| In the Company of My
Lord - 10 |
 |
By Ma Gurupriya
[Published in Vicharasetu – November 1991. The author Ma Gurupriya was then ‘Ratnadeepa’]
Jagannaatha
– Lord of The Universe
Earlier
we had gone for a pilgrimage to Sree Jagannaatha Kshetra,
Puri.
The pathways of this place have become holy by the
footprints of innumerable devotees, Sages and Seers from
every corner of the country over the ages.
The place is especially associated with the memory of
the great Sree Chaitanya Mahaaprabhu, the widespread
spirituo-social revolution brought about by whom through the
double-edged sword of Jnaana and Bhakti had flooded the
country five centuries ago.
His famous Naama-Sankeertana, with
the power of which he united the people, fought the
caste-inequities and led a massive ‘civil disobedience
movement’ in Bengal, is still vibrant in the atmosphere of
Puri.
The dawns and the dusks get charged with the Naama-Sankeertana echoing from the small temples, Ashrams and
by-lanes.
In
the main Sree Jagannaatha Temple shrine, the Lord reminds
one of the little Vraja-boy Krishna posing between His
brother Balaraama and sister Subhadra.
The Lord here is called Jagannaatha
(Lord of the Universe), and is significantly without
hands and feet.
Standing in front of the shrine Aroopji recalled what
Baba told him long back: “After visiting all pilgrim
centres, a devotee finally comes to see Sree Jagannaatha and
their he finds that the Lord of the Universe has neither
hands nor feet; He does not do anything, He does not move.

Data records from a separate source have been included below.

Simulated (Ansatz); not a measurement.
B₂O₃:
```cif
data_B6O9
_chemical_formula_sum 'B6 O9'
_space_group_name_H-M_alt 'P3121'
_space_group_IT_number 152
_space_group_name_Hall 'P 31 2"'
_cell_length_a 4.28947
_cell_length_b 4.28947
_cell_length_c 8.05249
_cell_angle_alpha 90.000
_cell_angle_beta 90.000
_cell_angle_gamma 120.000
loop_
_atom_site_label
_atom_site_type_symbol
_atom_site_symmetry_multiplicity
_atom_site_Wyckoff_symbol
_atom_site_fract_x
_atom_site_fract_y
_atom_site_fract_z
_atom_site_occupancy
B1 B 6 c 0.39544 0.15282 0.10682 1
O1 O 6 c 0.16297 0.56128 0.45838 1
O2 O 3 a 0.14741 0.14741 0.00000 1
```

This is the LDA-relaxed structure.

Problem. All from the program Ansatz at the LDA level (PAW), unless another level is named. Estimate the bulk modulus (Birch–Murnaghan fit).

The huge wide eyes of the idol speak only of the
‘awareness’, the ‘witness’.”
Jagannaatha indeed! One cannot but experience His Jagannaatha roopa in the vast expanse of the sea by the side of
which the temple is situated.
As is devotion permeated in the air of Sree
Jagannaatha Kshetra, so is He Himself permeating everything
everywhere.
One can see His face with an all-embracing smile in
the silent dusks and the serene dawns – against the
horizon where the sky embraces the sea.
He is felt in the huge mighty waves rolling and
lashing sportfully over the shore, and in the calm
unfathomable depths far inside – away from the shimmering
ranges.
Wherever
nature stands with vast expanse, be it a mountain-top, an
ocean or an open field, wherever the limitless sky descends
to embrace the horizon, the sight brings in the revelation
of how the Creator embraces His whole Creation. The mind
becomes still with the realization that although small and
insignificant, we too are a part of His great Creation which
moves on and on in its own rhythm! Ego stands humbled musing
over the marvel of the Great Jagannaatha!
Attention
& Sacrifice – the Saadhana of Devotional Refinement
One
day, while passing by the hawkers on the sea-side, my eyes
suddenly fell on a brass idol peeping from a pile of brass
vessels and lamps. It was a little Krishna, crawling.
With a crown decked with jewels and bright
peacock-feather on the head he was stretching out his hands
for butter. Tilting the head and looking up with wide eyes,
he was saying: “Look at me, how sweet and beautiful I
am!” beautiful indeed he was, charming and tender. I felt
so beckoned by this little one that I stretched out my hand
to take it home. I called Aroopji and expressed my desire.
Aroopji
nodded but said: “Will you be able to look after him with
proper care and regularity?” I told myself: “Yes, do I
really deserve to take you home?
Till now, you have not given me regularity in
devotional routine. I am enchanted no doubt by your innocent
appearance; but if I take you home, will I be able to look
after you with love and care in the proper manner
everyday?”
It
was very difficult to take my eyes away from the little one,
who I felt was crawling forward to jump on to my lap, I
stretched my hands twice or thrice, every time withdrawing
them thinking the act would be an impulsive one.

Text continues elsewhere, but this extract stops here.